Sunday, January 25, 2015

Distance Is a Relative Concept

We consider distance an objective value. We measure it as the amount of space between things. We measure it in inches, yards, miles ... or their metric equivalents.


That is as objective as it gets, isn't it?

A mile is a mile is a mile is a mile.

This kind of reminds me of an old joke, though:
"What is heavier? A pound of feathers or a pound of steel?"
A pound is a pound is a pound, right?
Would you still think that if you dropped either of those on your toe?

Cookie got me thinking about these things.

When she goes exploring in the bush and gets 300 yards away, I am on pins and needles. It is further than I'm comfortable with. Does SHE think she's gone THAT far? Nope, she does not.

I got thinking about it and I figured out why.

For me, to make it 300 yards through the bush and snow would take a LONG time. 

For Cookie? Cookie's top clocked speed through the bush is 20 miles an hour. That is 35,200 yards. That is 586 yards a minute.

Cookie can cover 300 yards in 30 seconds!

Is 300 yards still far away then? Not really, is it? That makes distance very relative. Relative to how fast one can cover it. It becomes a matter of how fast, not how far.

Just check out the distance between Cookie's leaps.
Looking at it that way, I have to give it to Cookie that keeping under 300 yards is indeed staying close around.

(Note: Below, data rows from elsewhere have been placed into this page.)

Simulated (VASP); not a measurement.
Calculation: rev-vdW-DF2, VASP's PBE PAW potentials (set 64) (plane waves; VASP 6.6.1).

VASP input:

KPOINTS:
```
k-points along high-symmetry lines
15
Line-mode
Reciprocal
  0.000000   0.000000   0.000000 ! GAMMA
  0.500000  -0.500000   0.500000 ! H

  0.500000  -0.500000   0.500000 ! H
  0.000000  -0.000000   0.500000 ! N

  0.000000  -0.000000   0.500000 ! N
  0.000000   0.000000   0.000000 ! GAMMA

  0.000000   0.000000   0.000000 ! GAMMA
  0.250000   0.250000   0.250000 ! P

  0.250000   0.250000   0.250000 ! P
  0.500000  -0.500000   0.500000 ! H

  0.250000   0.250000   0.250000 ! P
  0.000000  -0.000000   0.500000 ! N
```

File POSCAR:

From her perspective anyway. My idea of staying close around SOMEWHAT differs from hers. I'm measuring it by how fast I COULD get there.

The mismatch in our athletic abilities is a source of dilemma. For me. 

It's not that Cookie doesn't come back. But what if something happened out there, all those 300 yards away? How fast could I get there to help?


On the other hand, Cookie craves the freedom to explore the bush.

She thrives on running around following animal tracks and whatever else she finds so desirable out there. We don't want to take that away from her. After all, what else would we have 80 acres of property for?

I came to two conclusions.

The only meaningful way of measuring distance is in time units. And I have to seriously work on running through the bush faster.

Related articles:
From The End Of A Lead Line To Casa Jasmine: Meet Cookie, Our New Adoptee
Creative Solutions And An Incidental Product Review
Taming Of The Wild Beast: Cookie's Transition To Civilization  
Staying On Top Of The Ears: Cookie Is Not Impressed  
Who's Training Whom? Stick And Treat 
Observation Skills Of Dogs  
If You Want Your Dog To Do Something, Teach It  
Tricks? It's Not Just About The Tricks 
What Constitutes The Perfect Dog?
Are Dog Training Classes Really For The Dogs?  
Look Where You Want To Go: Finding My Reactive Dog Training Zen Zone? 
Dog Training And Emotions 
Dog Training And Emotions: Postscript
Dogs Love Sentences In Question Form?
Not All Dog Trainers Were Created Equal Either 
A Thought On Separation Anxiety
Happy One-Year Adoptoversary, Cookie!
About Freedom, Trust And Responsibility: A "Pilot Study"
So, We Have A Bear 
About Happiness: What Makes Your Dog Happy? 
Our Example Of The Use Of "Look At That" (LAT) 
Why Do Dogs Dig?
Who Is In The Wrong?
Your Dog Wants To Follow You. You Just Gotta Be Going Some Place
We Still Have Two Dogs: A "Pilot Study" Part Two  
Early Winter Safety: Exploring New Territories
Cookie Is Okay. We ... Might Be, Eventually. (Don't Try This At Home)
One Thing I Love About Winter: I See What They "See" 
Give Your Dog What They Need, Get What You Want
Cookie, The First Of The Great Hunting Rottweilers 

34 comments

  1. This is a great way to describe distance--good luck with the training on running through the bush; I have accepted that Barley will always be much much faster than me, but luckily for me, she feels much more confident when she's right beside me, so usually she's no more than 20 feet from me since that's the maximum distance we trained sit-stays and down-stays at :)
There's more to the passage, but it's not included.